Indeed, the United States still dominates global research and development, says Samuelson:

  • In 1981 American companies and laboratories accounted for 45 percent of research and development among the members of the Organization for Economic Cooperation and Development, which are generally the world's richest nations.
  • In 2000 the U.S. share was still 44 percent -- despite the increase in other countries' scientists and engineers and a decline in U.S. defense research and development.

We must be doing something right, he says. Our decentralized research and development system excels at moving ideas to market and constantly reinvents itself. Here's an example:

  • In 1980 Congress passed the Bayh-Dole Act to encourage universities to license discoveries to companies.
  • It worked because in 2002 universities earned $915 million from licensing fees, almost four times the 1993 level, according to economists Richard Jensen and Celestine Chukumba of Notre Dame University.

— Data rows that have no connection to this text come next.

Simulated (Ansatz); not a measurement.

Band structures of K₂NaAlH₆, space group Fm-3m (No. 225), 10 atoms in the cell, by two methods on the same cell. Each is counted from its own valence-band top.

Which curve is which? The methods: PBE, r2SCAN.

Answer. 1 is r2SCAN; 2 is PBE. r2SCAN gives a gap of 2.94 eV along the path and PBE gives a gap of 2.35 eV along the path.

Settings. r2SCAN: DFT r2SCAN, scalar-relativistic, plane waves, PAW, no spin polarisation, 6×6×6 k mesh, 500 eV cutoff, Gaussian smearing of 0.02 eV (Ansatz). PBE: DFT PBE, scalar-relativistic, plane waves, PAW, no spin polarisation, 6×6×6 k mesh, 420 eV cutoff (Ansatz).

What's crucial is sustaining our technological vitality. Despite the pay, America seems to have ample scientists and engineers. But half or more of new scientific and engineering Ph.D.s are immigrants; we need to remain open to foreign-born talent. We need to maintain spectacular rewards for companies that succeed in commercializing new products and technologies. Finally, we must scour the world for good ideas. No country ever had a monopoly on new knowledge, and none ever will, says Samuelson.